According to Kommersant’s assessment, based on data from the Central Bank, at the end of the second quarter, the total number of non-resident accounts with Russian brokers increased by more than 5%, to 25.9 thousand. Assets grew even faster. During the quarter they increased by 23%, to 1.06 trillion rubles. The main increase in accounts was provided by private investors (by almost 1.3 thousand units to 24.58 thousand units), and in terms of assets – by legal entities (by 23.6%, to 1.021 trillion rubles).

This dynamics of accounts and assets is associated not only with the actions of Russian companies in redomiciliation and registration of offshore companies, but also with the change of jurisdictions by companies operating in Russia. According to a Kommersant source in a large investment company, all organizations that interact with the Russian Federation in one way or another are forced to look for alternative places to store money and alternative countries for settlements. “Many Western counterparties may be wary of secondary sanctions if they work directly with Russian companies. When interacting with non-Russian companies, this risk for them is reduced,” notes Dmitry Lesnov, head of the client service development department of Finam Financial Group.

There have been noticeable changes in the geography of the inflow of funds. If at the beginning of the year the assets of clients from the UAE grew most actively (eight times, to 63 billion rubles, see Kommersant on June 13), then at the end of the second quarter the dynamics slowed down – by 42%, to 89.5 billion rubles.

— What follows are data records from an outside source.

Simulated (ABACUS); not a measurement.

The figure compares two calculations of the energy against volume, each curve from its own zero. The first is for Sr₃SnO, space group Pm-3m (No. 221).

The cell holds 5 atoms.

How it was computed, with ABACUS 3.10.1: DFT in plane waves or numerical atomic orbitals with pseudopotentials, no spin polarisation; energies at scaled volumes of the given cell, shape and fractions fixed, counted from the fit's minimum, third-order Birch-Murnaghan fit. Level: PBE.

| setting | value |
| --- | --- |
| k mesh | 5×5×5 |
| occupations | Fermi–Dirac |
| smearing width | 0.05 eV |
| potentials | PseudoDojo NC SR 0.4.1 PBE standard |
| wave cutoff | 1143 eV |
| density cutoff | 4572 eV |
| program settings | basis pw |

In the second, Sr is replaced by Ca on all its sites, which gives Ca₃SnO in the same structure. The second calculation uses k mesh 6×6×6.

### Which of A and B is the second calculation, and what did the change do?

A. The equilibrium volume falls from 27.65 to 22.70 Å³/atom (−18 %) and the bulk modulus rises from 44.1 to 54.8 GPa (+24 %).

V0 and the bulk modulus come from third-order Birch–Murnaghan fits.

Now the main increase has come from international companies from the territories of the SAR (i.e., internal offshore companies), whose assets have grown by more than 13 times, to 133.6 billion rubles. According to this indicator, they took second place after Cyprus (506 billion rubles).

The assets of clients from external offshores – Panama, the Marshall Islands, the islands of Saint Kitts and Nevis, Guernsey and Grenada – showed multiple growth. There was a noticeable, although not so significant (by 35%), increase in the assets of clients from Belize, in terms of which the country is one of the five largest in the Russian market.

The UAE, which initially attracted Russian investors with its “warm climate and loyalty,” subsequently “changed its attitude towards Russians,” notes Maria Agranovskaya, managing partner of the GRAD Bar Association. According to her, other jurisdictions previously popular with Russian companies, such as the Cayman Islands and the British Virgin Islands, “have begun to take into account the sanctions restrictions imposed against Russian companies.”

In such conditions, the choice of jurisdictions is justified by the legal security of the company’s assets, as well as a preferential tax regime. As Denis Polyakov, head of the Digital Economy practice at GMT Lega, notes, SARs are part of Russian legal reality, which means that the illegal actions of individual states, expressed in the introduction of unilateral sanctions, will not affect the ability of international companies registered or redomiciled in the SAR to own assets. “Belize and Panama, at the moment, also, unlike most other offshores controlled by the UK or the USA, have not taken restrictive measures against the Russian Federation, Russian persons or companies with Russian participation,” notes Mr. Polyakov.

However, priorities may be revised in the context of a constantly changing geopolitical situation, according to market participants. “If the authorities of the still friendly country in which the companies are currently registered, officially or unofficially, create obstacles and create risks for the company’s operating activities, then the company’s migration in the future is quite real,” notes Dmitry Lesnov.

Meanwhile, interest in the Russian market is also growing from foreign funds (primarily from friendly countries), since securities are traded at a significant discount to most world markets. “We see an increase in demand for Russian assets from the countries of the Middle East,” a source at the brokerage company told Kommersant. For the greatest convenience of accounting and access to the market, he specified, foreign investors are trying to open brokerage accounts in the Russian infrastructure.